Hi, New to this forum, but the article says to notify you of any errors we catch. So here I am... In the Zener Diodes article, mid way through there is a discussion of adding a load to the circuit and calculating the current, etc. More importantly, finding out if the zener is even turned on looking at the R-dropping resistor. At the end of the calculations box figuring out (using Ohm's law) what the minimum R-dropping resistor should be is a paragraph described below: "Thus, if the load resistance is exactly 38.889 kΩ, there will be 12.6 volts across it, diode or no diode. Any load resistance smaller than 38.889 kΩ will result in a load voltage less than 12.6 volts, diode or no diode. With the diode in place, the load voltage will be regulated to a maximum of 12.6 volts for any load resistance greater than 38.889 kΩ." okay, a couple of words are reversed - Any load resistance 'smaller' - should be 'greater'. (as the example of 100K proves). Like wise - the last line ....for any load resistance 'greater' - should be 'smaller' to keep the 12.6 volts. Hope this helps.

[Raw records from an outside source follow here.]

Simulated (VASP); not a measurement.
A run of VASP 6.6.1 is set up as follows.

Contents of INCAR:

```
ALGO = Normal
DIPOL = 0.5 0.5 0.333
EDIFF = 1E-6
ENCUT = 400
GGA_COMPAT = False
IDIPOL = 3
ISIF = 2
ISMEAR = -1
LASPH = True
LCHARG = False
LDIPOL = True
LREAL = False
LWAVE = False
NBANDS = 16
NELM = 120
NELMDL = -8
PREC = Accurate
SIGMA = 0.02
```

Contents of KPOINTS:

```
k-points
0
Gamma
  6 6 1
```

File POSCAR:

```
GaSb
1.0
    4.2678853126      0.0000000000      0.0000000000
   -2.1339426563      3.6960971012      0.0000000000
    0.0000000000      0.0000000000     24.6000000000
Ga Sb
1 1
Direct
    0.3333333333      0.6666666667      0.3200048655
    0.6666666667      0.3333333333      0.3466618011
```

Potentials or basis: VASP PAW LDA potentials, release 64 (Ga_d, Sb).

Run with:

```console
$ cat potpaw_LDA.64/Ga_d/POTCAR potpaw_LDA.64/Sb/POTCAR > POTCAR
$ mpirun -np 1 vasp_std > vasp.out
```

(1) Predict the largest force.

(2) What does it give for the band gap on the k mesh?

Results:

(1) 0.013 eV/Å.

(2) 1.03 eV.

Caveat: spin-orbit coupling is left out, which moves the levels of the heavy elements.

Part of the problem is you are taking the paragraph out of context. An earlier set of paragraphs set up the problem as follows. After several problem worksheets to demonstrate the principle it follows with your problem paragraph. As you can see, we are talking two different cases, two different circuits. The author was discussing what the minimum resistance could be (maximum load). A smaller resistance will result in less voltage across the load. This is a true statement. The loading (not resistance, but amps) would be greater.